Block controversy an ugly new low
There's very little that can shock me on reality TV. I've chortled my way through cheating and tantrumming, name-calling and wine-chucking. More often than not it's simply harmless entertainment: stupid people willingly doing stupid things.
Host Scott Cam's confrontation with gay contestants Mitch and Mark is gearing up to be one of the ugliest altercations I've ever seen on 21st century television.
Here's what's gone down so far.
Earlier in the series, Sydney-based couple Mitch and Mark, who have been renovating houses together for most of their 14-year relationship, decided to convert the terrace on their top floor into a third living area, or entertaining space. The architect's plans had originally earmarked it as a master bedroom.
So far, so what.
But over time, an uncomfortable pattern has developed whenever host Scott Cam, the judges or even the other contestants spoke about this specific area. This, everyone said over and over, was Mitch and Mark's "party house" designed "for people like them". There was a snigger to it. A nudge. A condescension.
When it kept happening, over and over, particularly in the broader context of the way Mitch and Mark were portrayed by the show in several other ways, the implication became clear.
The gay boys from Sydney were making a big, noisy, clichéd gay disco for themselves and other frivolous gays just like them.
As the series went on you could see the two men becoming increasingly frustrated, and by Sunday night's judging, Mitch was at boiling point. Their style, said Neale Whittaker, was all about "theatricality". Their terrace room, nudge, wink wink, was a "party room", according to Darren Palmer (at this point, it's perhaps worth noting that Palmer and Whittaker are both gay themselves).
You could see that Mitch was at the end of his rope.
"Oh please," he fumed, his face a picture of barely-contained anger.
Mark was quick to back his partner. "It is a living space as any house in any suburban part of Australia has. And if they're making a judgment about us - because they've often said, 'People like us' - I need to understand what does that mean? Are you judging us?"

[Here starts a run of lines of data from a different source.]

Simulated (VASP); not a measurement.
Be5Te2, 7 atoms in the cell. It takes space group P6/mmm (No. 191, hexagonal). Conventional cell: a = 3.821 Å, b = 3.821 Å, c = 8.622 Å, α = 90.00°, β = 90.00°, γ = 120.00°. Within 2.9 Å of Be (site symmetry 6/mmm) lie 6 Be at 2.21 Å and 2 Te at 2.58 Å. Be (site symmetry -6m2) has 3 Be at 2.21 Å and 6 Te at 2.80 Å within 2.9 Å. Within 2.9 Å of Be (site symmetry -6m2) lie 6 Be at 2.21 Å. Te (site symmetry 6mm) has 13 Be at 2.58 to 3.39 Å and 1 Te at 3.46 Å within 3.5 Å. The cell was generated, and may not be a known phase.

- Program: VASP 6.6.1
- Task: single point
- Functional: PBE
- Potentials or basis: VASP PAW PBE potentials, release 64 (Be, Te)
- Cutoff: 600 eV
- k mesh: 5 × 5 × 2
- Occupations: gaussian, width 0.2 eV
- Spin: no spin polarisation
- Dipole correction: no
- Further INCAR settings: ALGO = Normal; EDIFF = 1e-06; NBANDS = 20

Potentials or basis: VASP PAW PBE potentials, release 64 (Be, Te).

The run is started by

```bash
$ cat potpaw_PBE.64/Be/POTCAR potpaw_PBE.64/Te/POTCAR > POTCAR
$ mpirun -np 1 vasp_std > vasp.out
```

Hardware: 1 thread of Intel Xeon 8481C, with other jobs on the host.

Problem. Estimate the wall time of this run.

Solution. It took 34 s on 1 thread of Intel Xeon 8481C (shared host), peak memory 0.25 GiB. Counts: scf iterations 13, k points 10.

This was too much for Scott Cam.
"I certainly don't think they are making a judgment about you guys personally," said Cam. "It's a judgment about having an entertainment space next to a master bedroom."
Perhaps if the endless "party house" comments had been made in isolation, you could argue that Mitch and Mark might be overreacting. Yes, they have called the space as a "party" area in the past.
But the sniggering tone of the repeated references gives it an entirely different, uglier edge.
And even more tellingly, the broader context of how Mitch and Mark have been portrayed by the show overall makes things very clear. Ever since the "boys" - as these two mature men in their 50s are invariably called - were introduced, the audience has been reminded again and again that their defining characteristic is that they are "gay".
During Mardi Gras, the couple's tradies donned fuchsia feather boas - because "gay". A few episodes in, Kylie Minogue appeared on set and Mitch and Mark were the only couple told to forfeit precious time working on their build to go and meet her - because "gay". Other contestants get The Travelling Wilburys or Vampire Weekend as background music during their segments. Mitch and Mark? Disco Inferno. Because "gay".
And this is how casual, insidious stereotyping and marginalising works - whether it's aimed at gay people, people of colour, women or other non-dominant groups. It's a joke. It's a bit of fun. It wasn't intentional. You're all the same, aren't you, you all love these feathers and discos and flashy theatricality?
But it's veiled enough that you can semi-plausibly deny it altogether.
And the targets need to shut up and pipe down and learn to take a joke if they want to fit in with everyone else.
The teasers for Monday night's episode suggest this won't be the last we hear of the matter. "Mitch and Mark are angry and they're spitting chips at me," thunders a miffed Scott Cam before the audience learns that the host will be storming off set as the week begins.